Huge debts accumulated at university could cause students to go bankrupt, a study has claimed. The study, compiled by price comparison website uSwitch.com, estimated that one in ten students could be declared insolvent after they have had to borrow thousand to pay for tuition fees, accommodation and living expenses.
Even if they can avoid bankruptcy students face 11 years of debt as the costs of attending university continue to spiral upwards. Most undergraduates already have to get paid work to help them keep their borrowing down, and sometimes that can mean missing lectures to go to work.
The report will make unpleasant reading for students and their parents, following on from the Government’s higher education funding regime introduced last year, in which universities were allowed to charge £3,000 a year in tuition fees, up from the previous high of £1,250. As fees have soared, increasing rents and rising living costs have led to students needing to borrow record levels of money, or get jobs, or ask parents for more money to be able to get through a three year course.

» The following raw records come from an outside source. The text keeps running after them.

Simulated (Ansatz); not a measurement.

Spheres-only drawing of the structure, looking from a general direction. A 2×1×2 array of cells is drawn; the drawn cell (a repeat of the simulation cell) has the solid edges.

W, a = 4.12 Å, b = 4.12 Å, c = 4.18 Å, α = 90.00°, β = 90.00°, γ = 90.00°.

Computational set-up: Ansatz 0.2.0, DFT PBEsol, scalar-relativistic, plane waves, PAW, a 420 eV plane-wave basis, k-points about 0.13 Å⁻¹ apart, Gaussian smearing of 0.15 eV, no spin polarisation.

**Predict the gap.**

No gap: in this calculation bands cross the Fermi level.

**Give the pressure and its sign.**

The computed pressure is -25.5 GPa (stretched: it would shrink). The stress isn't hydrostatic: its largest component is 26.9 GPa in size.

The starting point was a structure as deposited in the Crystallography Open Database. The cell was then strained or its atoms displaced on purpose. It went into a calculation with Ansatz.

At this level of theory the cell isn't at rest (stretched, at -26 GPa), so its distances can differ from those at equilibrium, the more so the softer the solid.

Two hundred thousand students are about to start university courses this autumn and the total student population faces debts of £3.2bn, almost treble that of 1997. The last ten years have seen graduate salaries rise by 51% at the same time as student debt has rocketed by 167%. The result is that 10% of students end up considering bankruptcy as a solution.
It is said that some students start work with a debt of £30,000, and the inevitable knock-on effect it will have on their lives. A survey by university guide Push.co.uk found that last year’s freshers expect to have debts averaging £17,500 by the time they leave university. For this year’s starters the debt will be £21,500 come their graduation.
Student debt could lead to a change in the country’s demographics as middle class students, ineligible for means-tested grants and bursaries will have debts so bad that they will have to out off buying a home or starting a family.